Probably every insurance professional can tell you how – at least once a day – he or she is behind one goal, one-on-one with the goalkeeper in the last 10 seconds of the game. Of course we are service professionals, helping clients to find what insurance is best for them.  Nevertheless, you’ve got to make this shot, this mini-sale against the Keeper of Lost Sales, or the game won’t go on.   

An example: You’ve quoted someone on the phone, you’ve asked for the sale, they’ve agreed the need is there and the price is good and they have the money and what’s more, the client is a marathon runner…So you ask: Which does he think is better, 20 years or 30…But, what is he saying?.. ”I’ll call you back.”  

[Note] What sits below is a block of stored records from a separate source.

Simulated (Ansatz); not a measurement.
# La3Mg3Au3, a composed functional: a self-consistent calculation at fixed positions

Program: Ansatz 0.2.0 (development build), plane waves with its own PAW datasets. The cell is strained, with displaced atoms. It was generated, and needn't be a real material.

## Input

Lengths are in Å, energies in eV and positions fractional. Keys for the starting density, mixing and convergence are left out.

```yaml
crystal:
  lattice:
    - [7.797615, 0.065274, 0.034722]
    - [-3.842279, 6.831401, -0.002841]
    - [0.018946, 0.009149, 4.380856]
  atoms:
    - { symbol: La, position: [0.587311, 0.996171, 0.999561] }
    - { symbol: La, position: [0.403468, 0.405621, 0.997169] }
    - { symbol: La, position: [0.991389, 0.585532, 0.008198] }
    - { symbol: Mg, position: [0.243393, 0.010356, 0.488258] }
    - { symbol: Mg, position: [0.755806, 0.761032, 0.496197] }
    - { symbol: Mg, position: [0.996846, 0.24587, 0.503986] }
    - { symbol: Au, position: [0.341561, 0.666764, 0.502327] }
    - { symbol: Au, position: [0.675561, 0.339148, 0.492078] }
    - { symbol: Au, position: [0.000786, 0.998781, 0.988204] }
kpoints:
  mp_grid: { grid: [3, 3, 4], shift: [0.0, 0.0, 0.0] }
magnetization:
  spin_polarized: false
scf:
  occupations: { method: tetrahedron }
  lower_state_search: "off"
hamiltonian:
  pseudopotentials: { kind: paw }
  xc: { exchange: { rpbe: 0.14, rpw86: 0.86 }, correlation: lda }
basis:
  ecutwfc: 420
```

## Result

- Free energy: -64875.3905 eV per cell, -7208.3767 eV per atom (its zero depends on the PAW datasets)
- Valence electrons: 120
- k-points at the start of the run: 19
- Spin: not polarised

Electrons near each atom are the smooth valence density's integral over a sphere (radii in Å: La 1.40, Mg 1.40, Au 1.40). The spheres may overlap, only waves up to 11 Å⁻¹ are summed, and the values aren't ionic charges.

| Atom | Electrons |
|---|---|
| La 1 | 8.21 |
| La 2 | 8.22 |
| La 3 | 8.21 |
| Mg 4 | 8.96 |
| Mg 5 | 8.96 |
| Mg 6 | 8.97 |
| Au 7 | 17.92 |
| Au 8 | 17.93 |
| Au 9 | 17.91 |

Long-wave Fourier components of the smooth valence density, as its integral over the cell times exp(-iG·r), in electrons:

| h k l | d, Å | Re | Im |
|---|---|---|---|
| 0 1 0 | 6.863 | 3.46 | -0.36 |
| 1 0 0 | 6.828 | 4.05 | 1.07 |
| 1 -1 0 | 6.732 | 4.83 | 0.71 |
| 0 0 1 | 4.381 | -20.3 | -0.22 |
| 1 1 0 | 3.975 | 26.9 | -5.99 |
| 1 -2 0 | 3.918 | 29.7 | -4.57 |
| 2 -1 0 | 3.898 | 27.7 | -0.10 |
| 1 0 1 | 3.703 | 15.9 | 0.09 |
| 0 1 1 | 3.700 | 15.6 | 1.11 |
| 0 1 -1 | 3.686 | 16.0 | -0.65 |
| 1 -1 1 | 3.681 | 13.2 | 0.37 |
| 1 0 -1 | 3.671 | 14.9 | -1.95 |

This is like the Love Object of your dreams wanting to be friends. In the history of the world, no prospect ever called back if they said they would. Now your silence is like a stench…The crowd has stopped cheering, stopped breathing….The puck has bounced back off the goalkeeper’s glove, and you’ve got 5 seconds to shoooooot…. 

You say: “OK Great…Well, I guess I’ll be talking to you soon, then….” 

You can almost hear the exhale on the other end. The crowd, too. The Keeper of Lost Sales drops his guard, relaxing…. 

You say: ”…Say, you know, Harold…stuff falls through the crack...Why don’t I just call you next week to check in…that be all right?” 

And before he can get his stick up, the puck is rocketing past the Keeper of Lost Sales, off his right shoulder, hitting the bar in the left corner and bouncing, angling I N !  It’s overtime and you’ve got more game. 

40% of the time the prospect says OK, call me back next week. 50% of the time he needs to have some bit of negotiated-win, so he says: “Better make it two weeks.” Only 10% of the time does the Keeper of Lost Sales repeat: “No, I’ll call you.” 

This exciting little mini-sale is more important than just giving you Overtime. It starts the game over again for you. However, in the next call, the prospect knows you’re already, and if you call back when you said you would, he probably trusts you a little more. Also, if he has to put you off a second time, he may well be a little more apologetic. And gradually, if you are persistent and professional…He may come to feel he owes you serious attention…just for your diligence.   

All over the country, the best insurance professionals are maintaining lots of these continuing sales “dialogues.” In every interchange where you don’t close the sale on the phone, you will at least need to “sell” it into Overtime again. Many insurance professionals have 50 or more of these “dialogues” growing, like a farm, and they reap a few every week. This is especially true of Direct Response Sales, using the telephone to contact a prospect that is interested in life insurance. And the mini-sales go on and on: 

Hi..Harold…Remember that insurance application I sent out to you last week? You’ve sent it back?….Oh, your wife sent it….Yesterday…You think she sent it….Is your wife there? Can you check with her?… Oh, she didn’t…Well, can you ask her to send it today?…Right….Then I’ll see it by the end of the week, right? And how did the paramedic go? …Didn’t show up?…Oh, she didn’t show up because you canceled…Oh she did show up and then you cancelled…Well did you reschedule?… She won’t? Won’t even come back?  Well just get the app off to me, and I’ll call the paramedic to reschedule….Yeah, I’ll try to get someone else. 

And so you call the paramedic…The paramedic will not go back to the customer because the customer won’t turn off the TV and so obviously doesn’t respect the paramedic. You guessed it…..Another mini-sale.